The BC SPCA is asking pet guardians to be sensitive to migrating shorebirds and nesting birds this spring. Dogs running off-leash on beaches and tidal flats often rouse flocks of shorebirds, who then swirl in circles looking for another quiet place to land. While the birds may not be hurt directly, the harm done to them is indirect. If the birds aren’t able to feed and build their energy reserves to fly to the next staging ground in their migration, they could perish in flight. The Pacific coast, particularly the Fraser River delta, is part of an international migratory bird flyway and crucial feeding ground for thousands of shorebirds.
Researchers from Simon Fraser University have recently discovered that, along with insects and worms, 70 per cent of a shorebird’s diet is made up of a paper-thin slime of biofilm found on tidal mudflats. Migrating birds such as sandpipers, red-necked stints and dunlins suck up this slurry. With such a short timeframe to stay ahead of the weather, shorebirds must spend as much time as possible on the ground eating so they have the energy to fly hundreds of kilometres to their next stop. With each disturbance, time and energy are wasted.

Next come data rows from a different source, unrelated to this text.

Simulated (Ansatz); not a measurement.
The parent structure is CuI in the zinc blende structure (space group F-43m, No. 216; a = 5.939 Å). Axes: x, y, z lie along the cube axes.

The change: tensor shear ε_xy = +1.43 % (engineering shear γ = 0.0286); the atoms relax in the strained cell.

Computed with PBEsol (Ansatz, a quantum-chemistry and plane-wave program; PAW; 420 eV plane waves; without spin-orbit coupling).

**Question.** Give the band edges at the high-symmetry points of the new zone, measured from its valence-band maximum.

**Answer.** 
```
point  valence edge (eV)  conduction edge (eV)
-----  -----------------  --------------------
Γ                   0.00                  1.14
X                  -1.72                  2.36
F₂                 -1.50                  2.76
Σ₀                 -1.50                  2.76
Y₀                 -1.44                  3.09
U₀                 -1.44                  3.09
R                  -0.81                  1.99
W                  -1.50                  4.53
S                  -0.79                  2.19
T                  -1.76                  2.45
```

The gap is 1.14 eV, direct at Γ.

Also during spring, thousands of waterfowl build nests amongst the grasses along waterways. During the month-long incubation period, female ducks and geese are quietly sitting on their eggs while the males remain nearby to guard the nests.
From April to June, if you see male ducks and geese patrolling pathways near the water, this is your signal to keep dogs out of the grassy areas along shores. Marauding dogs often flush the birds off their nests, sometimes stepping on the nests and jeopardizing the egg clutches. Not only does this harm the birds but under the federal Migratory Birds Convention Act it is illegal to disturb the nests of migratory birds – including waterfowl and songbirds. A summary offence can be up to a $50,000 fine or up to six months in jail. With worldwide populations of shorebirds and waterfowl in decline, largely due to habitat destruction and pollution, a threat easily avoided is to keep our pets away from sensitive wildlife habitats – particularly during the crucial nesting and migration times.
The same can be said for cats who prey on songbirds. Spring is the time when outdoor cats can do the most damage to vulnerable nestlings and fledgling baby birds. If you are one of the minority of people who allow their cats to go outdoors, it is important to supervise your cats’ outdoor time or have an outdoor enclosure to keep them confined to your yard. This is particularly critical for people living close to parks, creeks, ravines or other natural areas where songbirds nest and are most at risk. Songbird populations are also in steep decline across North America, so reducing threats we can control makes sense. Kitty can still enjoy the outdoors, but in consideration of wildlife as well as cat welfare.